Some might think of it as a ‘buzzword’. Others consider it a term to describe what they have known for some time. While some practitioners, policy makers and academics see it as a term that has revolutionised child protection responses to young people who come to harm beyond their front doors. Whichever way you describe it, one thing is true: the term ‘Contextual Safeguarding’ (CS) has become part of the child protection lexicon in the UK:

‘There needs to be a shift towards a model of Contextual Safeguarding where the risks are identified in different areas of the child's life and there's a coherent multi-agency response.’ (Parent participant in study on social care responses to exploitation by PACE, 2020)

It is not enough to work with individuals when a whole peer group is participating in harmful behaviour. Contextual safeguarding promotes awareness of vulnerability in the context … where adolescents spend their time, for example online, in parks or at school. (Triennial review of Serious Case Reviews, Brandon et al, 2020: 113)

It still strikes us as strange when we hear people reference or use ‘Contextual Safeguarding’, particularly when it appears in job titles. Like it's always been around. As if it is established to a point where everyone knows what it means, in theory and in practice. And to an extent, these quotes suggest that some people have ‘got it’. They have understood the essence of the idea, what those of us who work with it are trying to achieve and the potential that is yet to be realised. So too do many practitioners and young people who have engaged with our work in recent years:

‘The kids know what is safe these days and where they feel unsafe. So if adults listen, they can do something about unsafe places because they have the power to do that and to make things happen. Kids can't make the changes but know where is bad.’
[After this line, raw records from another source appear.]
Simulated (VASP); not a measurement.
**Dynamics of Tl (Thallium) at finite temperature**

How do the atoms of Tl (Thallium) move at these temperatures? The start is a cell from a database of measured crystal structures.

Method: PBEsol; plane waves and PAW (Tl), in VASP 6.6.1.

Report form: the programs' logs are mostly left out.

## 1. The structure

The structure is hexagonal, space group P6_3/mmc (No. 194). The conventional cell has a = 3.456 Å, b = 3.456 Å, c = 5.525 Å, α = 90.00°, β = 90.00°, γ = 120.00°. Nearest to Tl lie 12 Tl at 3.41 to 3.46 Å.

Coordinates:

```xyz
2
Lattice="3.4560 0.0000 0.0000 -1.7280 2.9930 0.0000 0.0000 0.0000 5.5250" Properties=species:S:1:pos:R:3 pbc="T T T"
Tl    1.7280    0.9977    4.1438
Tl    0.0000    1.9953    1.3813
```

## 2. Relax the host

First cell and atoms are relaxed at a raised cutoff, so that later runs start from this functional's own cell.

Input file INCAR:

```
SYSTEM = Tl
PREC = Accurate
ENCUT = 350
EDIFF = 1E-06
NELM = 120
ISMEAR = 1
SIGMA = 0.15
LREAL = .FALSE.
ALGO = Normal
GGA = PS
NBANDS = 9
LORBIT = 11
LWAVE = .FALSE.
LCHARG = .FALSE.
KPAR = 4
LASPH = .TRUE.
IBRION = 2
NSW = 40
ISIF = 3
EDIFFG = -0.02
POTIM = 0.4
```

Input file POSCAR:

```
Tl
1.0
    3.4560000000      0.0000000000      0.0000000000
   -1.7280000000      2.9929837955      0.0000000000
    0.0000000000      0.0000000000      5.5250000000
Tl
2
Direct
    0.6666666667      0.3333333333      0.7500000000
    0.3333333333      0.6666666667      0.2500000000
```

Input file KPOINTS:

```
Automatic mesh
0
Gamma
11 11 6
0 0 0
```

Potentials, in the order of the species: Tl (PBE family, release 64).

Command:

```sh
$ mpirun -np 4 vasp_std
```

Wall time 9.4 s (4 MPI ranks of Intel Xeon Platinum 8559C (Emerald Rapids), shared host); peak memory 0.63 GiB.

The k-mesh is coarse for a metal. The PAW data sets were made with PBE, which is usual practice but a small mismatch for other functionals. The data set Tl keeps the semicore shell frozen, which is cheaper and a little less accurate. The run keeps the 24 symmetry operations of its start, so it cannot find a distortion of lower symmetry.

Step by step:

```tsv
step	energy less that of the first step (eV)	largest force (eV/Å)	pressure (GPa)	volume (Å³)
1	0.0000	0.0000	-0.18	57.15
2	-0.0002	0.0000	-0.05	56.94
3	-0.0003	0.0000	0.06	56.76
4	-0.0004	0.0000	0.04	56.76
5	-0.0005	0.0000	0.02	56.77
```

(Young person, Scale-Up Project)

‘Because the ripple effect will work out. So if we deal with that issue as a community, with services, bang smack in the middle, the positive ripples will go all the way to the edge to where all of the young people and elderly members of the family and all the individual hub families [are] on the outside. … So that's why I think it could be so powerful.’

(Family group conferencing coordinator, Scale-Up Project)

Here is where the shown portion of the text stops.